If you ask an economist why housing is ‘unaffordable’, you’ll hear, “We don’t have enough supply.” That’s not the only factor, but it is apparently true

When you ask regular folks, the answer is very different.

A Bright MLS survey of 3,200 consumers, states more than 55% said the real problem is that people simply do not make enough money. Another question's response is 50% said mortgage rates are too high.

That tells me something important. The market is not just dealing with supply issues, it’s dealing with a monthly payment problem.

A buyer may want to buy, may have decent credit, they may have money saved. But once they add the mortgage payment, property taxes, insurance, utilities, repairs, and regular cost of living, well, the math just stops working.

That’s a big disconnect: ‘professionals’ talk about inventory, but consumers talk about survival.

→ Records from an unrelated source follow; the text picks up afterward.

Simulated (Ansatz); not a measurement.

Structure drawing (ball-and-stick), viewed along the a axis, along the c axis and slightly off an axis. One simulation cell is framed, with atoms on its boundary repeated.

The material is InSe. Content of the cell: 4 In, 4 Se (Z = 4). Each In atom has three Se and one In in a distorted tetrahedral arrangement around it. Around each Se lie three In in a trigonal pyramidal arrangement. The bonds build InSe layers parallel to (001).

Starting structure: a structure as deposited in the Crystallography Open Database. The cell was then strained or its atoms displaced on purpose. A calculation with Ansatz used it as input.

The age split is interesting too: younger buyers are often frustrated because homes are not being built where they actually want or need to live. And older buyers / owners are looking at something else-- property taxes, homeowners insurance, and the rising cost of simply holding onto a property.

That helps explain why the market feels stuck to me. Younger buyers just can’t get in as easily as a few years ago, and older owners are not that eager to move right now. Sellers are locked into old rates. Buyers are staring at payments they don't trust.

For most of us as small investors, the takeaway is simple: do not underwrite deals based on the market you wish existed—we must use today’s numbers—the real rent, taxes, insurance, higher costs of maintenance, vacancy, and of course, the real-after-everything cash flow.

I believe we’re in the “New Normal”, so let’s not assume rates are going back to 3%. Do not assume appreciation will bail you out. And please, don’t assume rent growth will fix a weak deal.

There may still be opportunity in this market, but it is not very forgiving. I believe the folks who do well will be the ones who stay disciplined and let the numbers speak the truth.

What do you think is the biggest issue right now: wages, rates, taxes/insurance, or lack of supply?